Oh yeah. Looking forward to that, I am. Last night at dinner I commented on how I will be turning 25 in less than 2 weeks. Which really sucks for me, because I am still single. According to some older people at my church, I need to hurry up and get married... apparently before my 25th birthday or all hope is lost.

I don't know if they got the memo or not, but the Regency era has long been over. The women of Jane Austen's time have been married and dead for over a century and the average age for women to marry in the 21st century is 27 years of age. So hopefully, I still have at least 2 more years before I consider all hope lost.

My mother told me I should skulk (ok she didn't use the word "skulk") but she told me to hang out at the grocery store... is that where people are supposed to meet these days? If I am going to meet someone is some crazy location, I would rather it be in the book store or something. That way I know they have some level of intellect (maybe).

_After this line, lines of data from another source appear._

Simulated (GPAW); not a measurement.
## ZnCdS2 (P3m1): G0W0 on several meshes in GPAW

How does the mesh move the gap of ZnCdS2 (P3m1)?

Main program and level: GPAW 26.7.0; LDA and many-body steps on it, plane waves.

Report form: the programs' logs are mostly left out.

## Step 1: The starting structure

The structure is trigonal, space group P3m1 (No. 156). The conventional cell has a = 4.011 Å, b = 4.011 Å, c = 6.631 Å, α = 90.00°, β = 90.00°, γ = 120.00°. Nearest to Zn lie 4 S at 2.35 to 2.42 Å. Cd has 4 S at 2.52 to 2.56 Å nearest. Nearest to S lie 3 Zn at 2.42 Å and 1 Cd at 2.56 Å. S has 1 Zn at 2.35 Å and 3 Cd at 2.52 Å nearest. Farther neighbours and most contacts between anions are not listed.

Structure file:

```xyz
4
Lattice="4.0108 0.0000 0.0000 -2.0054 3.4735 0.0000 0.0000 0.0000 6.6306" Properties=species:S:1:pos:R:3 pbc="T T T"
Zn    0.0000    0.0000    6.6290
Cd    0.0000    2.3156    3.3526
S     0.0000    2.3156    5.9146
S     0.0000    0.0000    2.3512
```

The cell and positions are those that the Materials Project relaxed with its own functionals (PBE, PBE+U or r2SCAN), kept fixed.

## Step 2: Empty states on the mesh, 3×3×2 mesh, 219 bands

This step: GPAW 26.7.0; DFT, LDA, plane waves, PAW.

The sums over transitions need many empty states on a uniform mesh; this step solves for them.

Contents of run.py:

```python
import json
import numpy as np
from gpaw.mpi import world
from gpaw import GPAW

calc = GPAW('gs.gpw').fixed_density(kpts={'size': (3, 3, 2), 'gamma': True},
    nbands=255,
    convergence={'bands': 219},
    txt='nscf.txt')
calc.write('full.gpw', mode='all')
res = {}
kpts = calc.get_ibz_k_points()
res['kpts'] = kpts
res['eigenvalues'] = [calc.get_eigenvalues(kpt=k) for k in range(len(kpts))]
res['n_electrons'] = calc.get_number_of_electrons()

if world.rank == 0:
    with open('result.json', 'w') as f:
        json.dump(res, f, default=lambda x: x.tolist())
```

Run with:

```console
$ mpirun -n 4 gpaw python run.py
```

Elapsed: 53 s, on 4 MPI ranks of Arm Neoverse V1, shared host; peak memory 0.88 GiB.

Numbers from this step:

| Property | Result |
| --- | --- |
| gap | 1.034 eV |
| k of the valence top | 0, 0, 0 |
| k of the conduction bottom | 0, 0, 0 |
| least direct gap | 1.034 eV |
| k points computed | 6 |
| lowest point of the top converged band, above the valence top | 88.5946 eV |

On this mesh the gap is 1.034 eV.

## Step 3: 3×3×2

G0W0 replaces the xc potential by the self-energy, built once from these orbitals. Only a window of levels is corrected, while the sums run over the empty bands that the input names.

Apparently, I am destined to marry a guy that I already know, according to my roommate. She thinks that because we have been friends for such a long time and have kept in touch over the phone, after he moved away, that we will be getting married at some point. There is no set date, but I will let you know if that changes. :) Frankly, I don't see myself getting married to any of the guys that I know right now, but that may just be my inferiority complex or the fact that they have ex-girlfriends that I don't feel like I am better than...maybe I make everything too complicated. Maybe I am still too immature for a mature relationship. Most of the relationships that I have witnessed over the years have been way too complicated for me to want to be involved in one myself. PITY PARTY. And done.